Sister Carol Ries and Lori Richardson of the Washington, D.C.-based Quixote Center painted a terrifying picture as they described their recent trip to Haiti. "People cannot gather in more than groups of two," they said, "so if there are three, even in church, people are taking a risk. In fact there have been occasions where the military has moved inside and shot people."
They spoke of messages pressed into their hands advising them of clandestine meetings with Haitians who had walked more than seven hours to tell their stories. The two women heard accounts of priests being beaten; they heard of the people's pervasive fear of the brutal "section chiefs," the lowest level of the Haitian military hierarchy, who are at the heart of the human rights violations there. Ries and Richardson said that the infamous Tontons Macoute (Haitian death squads) of the Duvalier dictatorships have reappeared and form yet another fearful element of repression.

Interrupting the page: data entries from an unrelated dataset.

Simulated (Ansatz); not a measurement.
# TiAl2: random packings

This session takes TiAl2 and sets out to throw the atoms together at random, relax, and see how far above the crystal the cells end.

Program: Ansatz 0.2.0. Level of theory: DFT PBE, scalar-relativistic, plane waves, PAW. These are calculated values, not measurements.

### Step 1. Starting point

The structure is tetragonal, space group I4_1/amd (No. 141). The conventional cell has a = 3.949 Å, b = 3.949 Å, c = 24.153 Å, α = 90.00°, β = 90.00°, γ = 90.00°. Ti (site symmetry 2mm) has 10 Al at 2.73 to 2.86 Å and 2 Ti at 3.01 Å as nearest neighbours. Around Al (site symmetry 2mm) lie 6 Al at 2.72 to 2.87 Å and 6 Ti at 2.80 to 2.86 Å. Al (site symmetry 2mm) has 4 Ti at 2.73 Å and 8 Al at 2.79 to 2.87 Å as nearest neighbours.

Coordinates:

Haiti remains a police state since the military's September 1991 overthrow of democratically elected President Jean-Bertrand Aristide. Aristide ascended to governance less than a year before with 67 percent of the popular vote, and it is to forestall popular support for his return to power that the forces of repression operate with impunity in Haiti.
International efforts to reinstate Aristide, especially those of the Organization of American States, have failed. Some say this is due to complacency with Haiti's status quo on the part of the Bush administration and others. Nevertheless, grassroots movements in the United States and elsewhere have pressed unceasingly for Aristide's return as Haiti's legitimate head of state.